Jump Start Tutorial for LLVM IR

By petabi 2018-05-19

Overview

  • Consider yourself a writer planning to publish a book on a platform.
    • LLVMContext: You are signing the agree button before using the platform.
    • IRBuilder: Pen to write.
    • Module: The book.
    • Function: The chapter or section, big or small.
    • Block: The paragraph.
    • Instructions & Values: Some letters and words. They are all essentially a value in LLVM’s eyes.

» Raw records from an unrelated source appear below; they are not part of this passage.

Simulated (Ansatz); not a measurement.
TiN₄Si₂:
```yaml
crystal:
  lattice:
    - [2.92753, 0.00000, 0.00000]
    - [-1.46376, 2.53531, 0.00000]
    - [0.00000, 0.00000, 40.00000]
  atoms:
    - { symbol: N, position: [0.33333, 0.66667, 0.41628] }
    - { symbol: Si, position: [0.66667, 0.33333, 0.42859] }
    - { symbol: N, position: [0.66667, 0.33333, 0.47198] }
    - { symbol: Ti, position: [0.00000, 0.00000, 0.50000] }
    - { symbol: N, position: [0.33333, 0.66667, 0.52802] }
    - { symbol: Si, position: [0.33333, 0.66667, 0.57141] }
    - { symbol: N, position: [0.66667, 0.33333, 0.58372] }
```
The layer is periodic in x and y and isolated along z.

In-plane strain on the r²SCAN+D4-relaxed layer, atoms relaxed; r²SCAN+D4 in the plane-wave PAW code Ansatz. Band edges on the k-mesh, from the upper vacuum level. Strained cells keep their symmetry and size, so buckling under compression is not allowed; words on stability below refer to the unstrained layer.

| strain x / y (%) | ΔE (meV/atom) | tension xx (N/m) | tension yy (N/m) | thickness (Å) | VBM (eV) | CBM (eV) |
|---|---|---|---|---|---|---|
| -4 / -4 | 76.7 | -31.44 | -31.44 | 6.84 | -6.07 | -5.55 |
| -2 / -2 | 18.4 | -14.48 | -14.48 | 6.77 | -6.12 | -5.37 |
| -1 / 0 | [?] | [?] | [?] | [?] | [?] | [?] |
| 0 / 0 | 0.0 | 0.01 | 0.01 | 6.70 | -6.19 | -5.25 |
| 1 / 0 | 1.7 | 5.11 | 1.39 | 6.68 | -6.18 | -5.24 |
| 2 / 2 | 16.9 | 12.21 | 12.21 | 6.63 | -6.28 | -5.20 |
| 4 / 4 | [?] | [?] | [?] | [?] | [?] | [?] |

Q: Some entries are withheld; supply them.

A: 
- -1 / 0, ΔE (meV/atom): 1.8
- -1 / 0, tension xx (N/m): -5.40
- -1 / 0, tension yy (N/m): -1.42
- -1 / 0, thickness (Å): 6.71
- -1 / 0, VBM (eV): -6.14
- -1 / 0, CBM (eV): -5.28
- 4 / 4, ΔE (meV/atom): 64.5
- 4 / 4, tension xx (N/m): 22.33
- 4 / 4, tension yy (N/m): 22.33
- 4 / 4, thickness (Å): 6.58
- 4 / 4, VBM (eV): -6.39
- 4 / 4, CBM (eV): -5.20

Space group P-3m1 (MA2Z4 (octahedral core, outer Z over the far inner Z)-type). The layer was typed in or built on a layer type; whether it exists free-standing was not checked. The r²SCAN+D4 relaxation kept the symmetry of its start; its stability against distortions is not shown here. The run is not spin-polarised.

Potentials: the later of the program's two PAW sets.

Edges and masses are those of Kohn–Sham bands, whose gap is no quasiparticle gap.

Now, you are all set!   Kidding! It is just a rough idea.


LLVMContext and IRBuilder

#include <llvm/IR/LLVMContext.h>

#include <llvm/IR/IRBuilder.h>

LLVMContext context;

IRBuilder<> builder(TheContext);

  • context: You only need a single instance of  LLVMContext which owns lots of LLVM data structures, the details of it is not important for now.
  • builder:  
    • Consider it as your pen to write code on a paper.  Or the head of a Turing Machine (TM). So don’t lose it!
    • How to write: builder.Create::SomeInstruction::(…)
    • The current position is very important. While you are writing, always be aware of where the tip is. 
    • To move the tip: builder.SetInsertPoint(/SomePoint/);

Module

#include <llvm/IR/Module.h>

auto module = llvm::make_unique<Module>(“jit 101”, context);

  • module will hold the code for the program you want to generate or all the fantastic tales you want to tell.
  • To get a reference for a specific function (bookmark): module->getFunction(foo)
  • To dump (i.e. publish) the code: module->print(errs(), nullptr);

Function

Say we want to create a function that takes a double and an integer and return a floating point and it has a mundane name bar

1. Declare prototype:

#include <llvm/IR/Type.h>

#include <llvm/IR/Function.h>

auto ret_type = Type::getFloatTy(context);

std::vector<llvm::Type*> arg_types;

arg_types.push_back(llvm::type::getDoubleTy(context));

arg_types.push_back(llvm::type::getInt32Ty(context));

FunctionType *fun_type = llvm::FunctionType::get(ret_type, arg_types, false);

Function *fun = llvm::Function::Create(fun_type, llvm::Function::ExternalLinkage, “bar”, module);

  • To declare the prototype, you first need to define argument types and the return type. Then use FunctionType::get() to make the type of the function.
  • Function::Create will create a function object owned by module. The second argument here llvm::Function::ExternalLinkage says the function is externally visible. A full list of the linkage types can be found in: ./include/llvm/IR/GlobalValue.h. The return value is the pointer to the Function object through which you can define the function.
  • You can fill in function body at some other time. And to retrieve the pointer: module->getFunction(“function_name”) and in this case, function_name would be  bar‘. If the name search fails a nullptr will be returned.

2. Function body:

  • To define the function body you must have a pointer to the function–fun in the above example. We need the argument, fun->args() to return an iterator for the arguments.  fun->arg_begin() and fun->arg_end()are available too.
  • The actual body of the function is a series of blocks. At least one of them contains a return instruction: builder->CreateRet(return_value);
  • How to generate the blocks will be explained in the later section, now, consider them somehow magically done.

3. Verify:

  • After you are done with the function, time for spelling check llvm::verifyFunction(*fun) will check the code and validate.  Now you can call the function from any where within the reach of the defined linkage type (llvm::Function::ExternalLinkage here).

4. Oops:

  • For error handling, you might want to delete the function object, in this case: fun->eraseFromParent();

5. Function call:

std::vector<Value *> variables;

variables.push_back(llvm::ConstantFP::get(Type::getDoubleTy(context), 0));

variables.push_back(llvm::ConstantInt::get(llvm::Type::getInt32Ty(context), 1));

// if the pointer is out of reach.

// auto fun = module->getFunction(“bar”); 

Builder.CreateCall(fun, variables, “callbar”);

 

  • Function call is a call instruction, CreateCall, written by builder. you just need to pass the pointer of the function object and the list of the pointers for the value you want to pass in as argument.

 

Block

The formalities are explained, now, let’s fill the body.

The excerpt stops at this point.